Matt Mackall wrote:
That's odd. Netpoll holds a reference to the device, of course, but so
does a normal "up" interface. So that shouldn't be the problem.
Another possibility is that outgoing packets from printks in the
driver are causing difficulty. Not sure what can be done about that.
I only tried once; maybe I misunderstood what was going on. I'll try
again tonight.
Oh, I think I see what's happening. The e1000 suspend routine does this:
if (netif_running(netdev))
e1000_down(adapter);
This leaves the interface up, but it stops the queue. Then
netpoll_send_skb() has this loop:
do {
npinfo->tries--;
spin_lock(&np->dev->xmit_lock);
np->dev->xmit_lock_owner = smp_processor_id();
/*
* network drivers do not expect to be called if the queue is
* stopped.
*/
if (netif_queue_stopped(np->dev)) {
np->dev->xmit_lock_owner = -1;
spin_unlock(&np->dev->xmit_lock);
netpoll_poll(np);
udelay(50);
continue;
}
/* ... */
again: /* proposed */
} while (npinfo->tries > 0);
so this will end up in an infinite loop, since netif_queue_stopped()

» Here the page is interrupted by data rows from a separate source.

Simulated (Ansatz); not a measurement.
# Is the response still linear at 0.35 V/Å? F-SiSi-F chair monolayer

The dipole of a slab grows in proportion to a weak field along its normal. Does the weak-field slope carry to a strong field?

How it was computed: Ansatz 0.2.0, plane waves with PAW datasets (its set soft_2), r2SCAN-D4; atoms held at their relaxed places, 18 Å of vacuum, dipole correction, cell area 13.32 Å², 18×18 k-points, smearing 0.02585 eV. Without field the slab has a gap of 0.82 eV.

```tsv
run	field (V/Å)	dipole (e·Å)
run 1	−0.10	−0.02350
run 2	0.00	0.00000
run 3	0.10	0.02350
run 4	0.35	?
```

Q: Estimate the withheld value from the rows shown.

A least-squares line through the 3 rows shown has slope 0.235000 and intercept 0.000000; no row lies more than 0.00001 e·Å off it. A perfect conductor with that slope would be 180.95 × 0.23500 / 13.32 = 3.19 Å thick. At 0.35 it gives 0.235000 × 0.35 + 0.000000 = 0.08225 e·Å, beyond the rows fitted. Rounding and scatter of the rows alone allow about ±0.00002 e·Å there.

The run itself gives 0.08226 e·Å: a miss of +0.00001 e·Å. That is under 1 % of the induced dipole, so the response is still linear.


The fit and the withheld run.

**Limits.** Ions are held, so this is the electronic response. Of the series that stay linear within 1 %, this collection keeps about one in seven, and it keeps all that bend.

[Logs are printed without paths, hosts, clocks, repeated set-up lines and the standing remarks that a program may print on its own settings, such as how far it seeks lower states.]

will always return true, and it never looks at npinfo->tries. Should
the "continue" be "goto again"?
Also, e1000_down does a netif_poll_disable(), but I'm not sure what that
actually does... Should it prevent netpoll from even trying to send?
It's generally going to suck, because unlike a polled serial port, the
device needs to be put to sleep. But if you're doing suspend to RAM,
I'm interested in suspend-to-ram. I presume that with suspend-to-disk,
booting with built-in netconsole will tell me useful stuff; that'll be
the next experiment.
you might be able to do something like this:
- unhook net device from suspend machinery (possibly just return success)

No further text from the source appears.